Being an Eagles fan is important to Pat, whose father's moods revolve around the team. He also witnesses his mother's pain, as she waits to see what temper her husband will be in based on a game's outcome. His father's mania is not unusual in Philadelphia, where Eagles fandom is a blood sport, something Pat gets caught up in at a tailgate party, when he attacks a Giants fan while defending his brother Jake.

Soon after his move back home, Pat is befriended in an odd and cautious way by Tiffany, who silently waits for Pat when he comes out to run (he works out 10 hours a day), and follows him at a distance. They begin a wary alliance, and she tells him she's scouting his work ethic, his endurance and his ability to persevere, but won't tell him why.

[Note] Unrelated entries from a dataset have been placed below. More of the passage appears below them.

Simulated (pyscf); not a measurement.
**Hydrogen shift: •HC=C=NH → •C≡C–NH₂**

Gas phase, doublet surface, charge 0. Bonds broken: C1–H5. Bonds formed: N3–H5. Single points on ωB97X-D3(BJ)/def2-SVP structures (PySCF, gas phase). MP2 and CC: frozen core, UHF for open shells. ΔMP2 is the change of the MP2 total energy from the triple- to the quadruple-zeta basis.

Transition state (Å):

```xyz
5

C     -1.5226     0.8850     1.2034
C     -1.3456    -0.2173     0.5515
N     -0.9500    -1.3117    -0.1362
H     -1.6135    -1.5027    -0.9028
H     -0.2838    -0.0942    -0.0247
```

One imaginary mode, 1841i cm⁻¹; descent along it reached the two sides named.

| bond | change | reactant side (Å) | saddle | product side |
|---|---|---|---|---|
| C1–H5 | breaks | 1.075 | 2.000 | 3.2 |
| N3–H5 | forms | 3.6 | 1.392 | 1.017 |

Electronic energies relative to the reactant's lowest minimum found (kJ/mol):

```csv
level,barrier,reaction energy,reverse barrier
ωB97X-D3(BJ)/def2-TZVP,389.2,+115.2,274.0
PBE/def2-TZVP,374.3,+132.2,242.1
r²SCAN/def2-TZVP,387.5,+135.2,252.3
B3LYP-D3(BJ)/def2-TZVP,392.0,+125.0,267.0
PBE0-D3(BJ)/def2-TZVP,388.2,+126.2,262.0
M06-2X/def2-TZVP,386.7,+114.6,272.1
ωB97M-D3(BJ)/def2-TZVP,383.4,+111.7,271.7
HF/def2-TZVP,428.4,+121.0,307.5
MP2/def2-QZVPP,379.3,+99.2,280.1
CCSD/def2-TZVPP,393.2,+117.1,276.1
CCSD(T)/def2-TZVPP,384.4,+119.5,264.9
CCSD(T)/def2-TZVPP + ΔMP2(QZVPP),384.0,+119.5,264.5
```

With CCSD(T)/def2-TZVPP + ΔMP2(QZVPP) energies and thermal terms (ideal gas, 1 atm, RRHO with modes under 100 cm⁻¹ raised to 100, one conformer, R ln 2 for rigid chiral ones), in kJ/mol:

Friendship, family, connection and discovery intertwine in a marvelous way in this appealing novel. Pat thinks that just when a movie's main character believes all is lost, something surprising happens, leading to a happy ending, so he continues to hope that he'll be reunited with Nikki, that God will not let him down. As Pat doggedly practices being kind rather than right, grace enters his life in unexpected ways ("Miracles happen on Christmas, Pat. Everybody knows that shit."), and he realizes that life is not a movie. In refusing to be defeated by pessimism, Pat learns about true silver linings, not pretty happy endings.--Marilyn Dahl

Shelf Talker: An engaging, poignant and sweetly funny novel about a man's search for happiness after heartbreak.